Thomson Reuters' stock fell 3.11 percent in New York on Friday.

One big project under Wenig was the launch last September of Eikon, aimed at knitting together dozens of disparate products after Thomson Corp's acquisition of Reuters in 2008.

The new product incorporates social media-like functions such as Twitter, and was designed to be more cost-effective and easier to install and provide upgrades.

But nine months into the roll-out, the company has migrated to Eikon only about 24,500 of the roughly 500,000 users of its legacy products, and Eikon brought in only about 3,500 new users, according to an internal company memo this week.

Thomson Reuters CEO Tom Glocer announced a restructuring of the Markets division and said he would assume personal responsibility for the business instead of hiring a replacement for Wenig. The moves put the onus of a turnaround squarely on Glocer.

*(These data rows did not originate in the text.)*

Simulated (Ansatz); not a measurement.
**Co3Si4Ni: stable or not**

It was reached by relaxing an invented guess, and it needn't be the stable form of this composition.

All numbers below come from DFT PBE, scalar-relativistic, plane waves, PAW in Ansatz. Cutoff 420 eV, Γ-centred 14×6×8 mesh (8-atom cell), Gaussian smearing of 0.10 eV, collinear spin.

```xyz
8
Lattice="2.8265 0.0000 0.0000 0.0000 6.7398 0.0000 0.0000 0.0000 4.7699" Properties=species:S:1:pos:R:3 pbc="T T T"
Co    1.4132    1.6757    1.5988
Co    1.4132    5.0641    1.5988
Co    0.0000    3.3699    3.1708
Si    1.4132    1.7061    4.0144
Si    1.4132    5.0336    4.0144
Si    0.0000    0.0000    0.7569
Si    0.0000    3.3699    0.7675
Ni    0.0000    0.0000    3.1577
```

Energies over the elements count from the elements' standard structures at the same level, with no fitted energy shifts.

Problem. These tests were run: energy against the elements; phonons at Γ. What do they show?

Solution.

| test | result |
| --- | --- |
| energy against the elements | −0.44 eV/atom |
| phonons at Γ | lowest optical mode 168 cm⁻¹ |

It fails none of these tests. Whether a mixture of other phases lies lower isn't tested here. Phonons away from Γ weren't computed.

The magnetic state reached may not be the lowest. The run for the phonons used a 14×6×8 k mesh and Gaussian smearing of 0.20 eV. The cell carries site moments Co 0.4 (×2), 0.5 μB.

"As he becomes more directly involved ... it's going to be very difficult to blame any poor performance on anyone else," said Larry Tabb, founder and CEO of Tabb Group, a financial markets research firm.

At a time when many banks are cutting staff, he noted, it was a tough task to persuade them to buy new products.

"During a time of transition, people vote for status quo rather than change," he said. "Thomson Reuters is dealing with very powerful competitor. Bloomberg, fortunately for Bloomberg and unfortunately for Thomson Reuters, has not made mistakes."